For example, the user is using an electronic device with voice-based navigation to find a pastry shop in the city. In the conventional voice-based navigation methods (e.g. 2101 and 2102), the user 2105 relies on earbuds for audible directions and must frequently check the visual map display for guidance. When the user 2105 reaches the general area of the pastry shop, the conventional voice-based navigation method (e.g. 2101 and 2102) simply notifies them of arrival without specifying the exact location. As a result, the user 2105 may struggle to locate the specific pastry shop and need to consult photos or maps on the electronic device. This diminishes the overall user experience and adds complexity to the voice-based navigation.

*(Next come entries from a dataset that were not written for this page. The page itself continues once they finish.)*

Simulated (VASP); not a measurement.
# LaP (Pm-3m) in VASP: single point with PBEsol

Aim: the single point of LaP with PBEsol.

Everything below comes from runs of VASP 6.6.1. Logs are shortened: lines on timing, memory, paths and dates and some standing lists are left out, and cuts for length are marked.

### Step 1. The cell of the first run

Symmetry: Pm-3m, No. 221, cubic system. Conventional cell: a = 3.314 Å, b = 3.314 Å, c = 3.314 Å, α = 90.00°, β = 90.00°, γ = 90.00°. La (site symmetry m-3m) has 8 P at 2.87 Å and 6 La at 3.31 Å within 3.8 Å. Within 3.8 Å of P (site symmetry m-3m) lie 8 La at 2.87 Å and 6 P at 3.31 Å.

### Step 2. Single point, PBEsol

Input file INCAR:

Now, the disclosed voice-based navigation method (e.g. 2103 and 2104) addresses these limitations by leveraging the inherent sensors of the electronic device 100, one or more technical advantages, minimizing reliance on visual map displays, and providing more detailed and accurate voice guidance. For example, the user is using the electronic device 100 with voice-based navigation to find the pastry shop in the city. When the user 2105 reaches the general area of the pastry shop, the disclosed voice-based navigation method (e.g. 2103 and 2104) provides the modified response such as “Your Destination “pastry shop” is in back side of you and just after the ATM”, “You see pastry shop. Look in right of it. After ATM, there is your destination”, or alike. As a result, the user experience is improved during the voice-based navigation.

The various actions, acts, blocks, operations, or the like in the flow diagrams may be performed in the order presented, in a different order, or simultaneously. Further, in some embodiments, some of the actions, acts, blocks, operations, or the like may be omitted, added, modified, skipped, or the like without departing from the scope of the invention.

Unless otherwise defined, all technical and scientific terms used herein have the same meaning as commonly understood by one ordinary skilled in the art to which this invention belongs. The system, methods, and examples provided herein are illustrative only and not intended to be limiting.

While specific language has been used to describe the present subject matter, any limitations arising on account thereto, are not intended. As would be apparent to a person in the art, various working modifications may be made to the method to implement the inventive concept as taught herein. The drawings and the forgoing description give examples of embodiments. Those skilled in the art will appreciate that one or more of the described elements may well be combined into a single functional element. Alternatively, certain elements may be split into multiple functional elements. Elements from one embodiment may be added to another embodiment.

The embodiments disclosed herein can be implemented using at least one hardware device and performing network management functions to control the elements.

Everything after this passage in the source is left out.